BayRadio | April 26, 2018

SPAIN’S president Mariano Rajoy has agreed to increase State pensions in line with inflation this year and next as a concession to the Basque National Party (PNV), whose vote will be crucial in approving the much-disputed national budget.

For the last six years, pensions have only risen by the legal minimum of 0.25% every January, sparking mass protests across the country.

Now, however, they will increase for 2018 by 1.6%, the average inflation figure, and go up again in 2019 by, probably, a similar amount, depending upon changes in the consumer prices index.

Widows’ and widowers’ pensions will also go up, to 56% of the deceased spouse’s income, instead of the government’s initially proposed 54%, but will rise to 60% in 2019.

Minimum and non-contributory retirement pensions were already due to rise by 3% and will still do so.

This 3% increase was the government’s response to the street protests, but demonstrators said it was not enough as it would still have left over five million State pensioners struggling to make ends meet as their own middle-income monthly payments would not qualify as ‘minimum’ and be subject to a rise.

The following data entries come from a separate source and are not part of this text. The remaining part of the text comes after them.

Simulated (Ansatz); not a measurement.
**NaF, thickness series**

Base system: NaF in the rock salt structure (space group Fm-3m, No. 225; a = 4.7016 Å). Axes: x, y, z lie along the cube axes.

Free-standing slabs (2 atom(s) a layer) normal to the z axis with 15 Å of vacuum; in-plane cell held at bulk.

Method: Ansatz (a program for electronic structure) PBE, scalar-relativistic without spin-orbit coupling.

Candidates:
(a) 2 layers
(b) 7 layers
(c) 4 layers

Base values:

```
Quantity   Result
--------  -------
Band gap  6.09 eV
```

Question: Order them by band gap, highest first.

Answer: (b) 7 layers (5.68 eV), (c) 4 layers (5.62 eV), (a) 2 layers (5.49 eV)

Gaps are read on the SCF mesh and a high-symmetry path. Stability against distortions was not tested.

The pensions reform, approved in 2013, which links pension calculation to national life expectancy, was due to come into force in 2019 – the year of the next European Parliamentary elections – but will not now apply until at least 2023.

Experts estimate that this reform based upon life expectancy would devalue pensions by an average of 5% over 10 years.

The PNV, in exchange for Rajoy’s compromising over pensions, has agreed to vote against amendments put forward by opposition parties which could prevent the budget from being signed off, but it is still not guaranteed that the Basque party will vote in favour of the budget as a whole.

Its leader Aitor Esteban says it wants the government to backtrack on applying Article 155 of the Spanish Constitution, which strips a region of its autonomous governing powers, to Catalunya.

Article 155 was applied in October in response to Catalunya’s regional government calling a ‘banned’ independence referendum.

Applying Article 155 to Catalunya is a particularly thorny issue for the Basque Country, which has long had its own independence supporters – albeit never called a referendum – since, even though those who want the Basque Country to secede from Spain are now very much in a minority, this could change in future years.

Spanish president Mariano Rajoy has always blamed the pension pot deficit for being ‘unable’ to increase retirees’ income by more than 0.25% a year, but now that he has agreed to up it by 1.6%, he says there will be no need to cut down on spending in social programmes such as welfare, education and healthcare in order to fund the higher pensions.

In fact, PP Parliamentary spokesman Jaime Olano has even said his party has not worked out how much the pension increases will cost.

Trade unions, who are supporting the pensioners’ protests, say the government needs to go even further and increase payments in line with inflation retroactively.

They have also signed a petition calling for decent pensions to be enshrined in the Spanish Constitution and for a minimum ‘wage’ for retirees of at least €1,000 per month.